Phone addiction has become a major worry that can negatively impact your health. Let's have a look at some of the psychological tricks that keep us hooked.
Why do we get addicted to our phones?
Have you ever wondered why some people pick up their phone 30 seconds after putting it down? Developing a compulsive need to use your phone to the point that it interferes with your life and prevents you from doing things may be a sign of addiction. In recent years, phone addiction has become a major worry that can lead to depression, anxiety, or teen angst. But what is causing a problem? Let's have look at some of the psychological tricks used by technological companies to keep us hooked.

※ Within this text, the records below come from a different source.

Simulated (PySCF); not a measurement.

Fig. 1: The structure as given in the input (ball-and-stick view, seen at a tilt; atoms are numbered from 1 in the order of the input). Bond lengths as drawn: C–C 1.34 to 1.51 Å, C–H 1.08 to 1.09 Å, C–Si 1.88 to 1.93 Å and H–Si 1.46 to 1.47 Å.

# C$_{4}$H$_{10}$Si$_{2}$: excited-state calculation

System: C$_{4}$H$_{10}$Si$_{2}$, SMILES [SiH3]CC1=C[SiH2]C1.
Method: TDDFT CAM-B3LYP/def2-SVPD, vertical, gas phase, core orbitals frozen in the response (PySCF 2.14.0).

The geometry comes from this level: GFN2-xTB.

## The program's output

Fear Of Missing Out effect (FOMO)
The concept of FOMO (fear of missing out) has been around for centuries, but with the advent of new technologies and social media platforms, its impacts have been amplified. When someone senses an opportunity coming up, as well as the possibility of a reward, they are more likely to see if it pays off. Text messaging is one of the many instances of how this all works. When you're waiting for someone to respond to a text, those three dots are used to keep you glued to your phone in expectation of a reward - which is, of course, a response to your text! How is it possible, you may wonder? Because you are unclear about the outcome, it creates a minor stress response — waiting for something to happen (or not happen). Simultaneously, it increases dopamine release, which increases stimulation and keeps you coming back for more.
Mobile apps are frequently designed to tap into the part of your brain that is responsible for habit formation and addiction. The text message example we just gave isn't the only psychological ploy that makes you check your phone all the time.
Red notifications on your home screen
You've been snatched yet again. We have all come across those red notification buttons designed to make you stop, pay attention, be cautious, and act now. This causes cortisol (a well-known stress hormone) to be released, as well as an emotional response to act to remedy the issue – ergo, take action.
Refresh is another habit-forming feature that we all use. Social media platforms such as Instagram and Facebook provide us with a limitless number of scrolling opportunities, and as soon as you become tired of waiting for a reward, you tap or pull to be rewarded with new content to scroll through.
Social media provides a platform for boasting; it is a place where objects, activities, and even happiness appear to be in competition at times. People compare their greatest, picture-perfect experiences, which may make you worry about what you're missing out on. Persuasive design stems from a desire to be liked or to have others agree with our viewpoints. Seeing a thumbs up or heart is arguably the greatest motivator to return to that platform.
Get ready! Persuasive technology is going to get even better
The rapid development of Artificial Intelligence will help technology companies in understanding human behaviour to determine when we are ready for another persuasion push to reward us and keep using their apps or platforms. Although technological advancements are unlikely to slow, being aware of these psychological tricks can help people cope with FOMO.
What can you do to reduce looking at your phone?
Be aware of the tricks that companies will take to keep you looking at your phone
Don’t ever feel like you are missing out if you are not on your phone.
Identify the apps you like and get the most out of, delete any that make you feel sad and minimise the usage of those that decrease your mood in any way.
Make sure you have plenty of interaction away from your phone.
And most importantly, remember to have fun!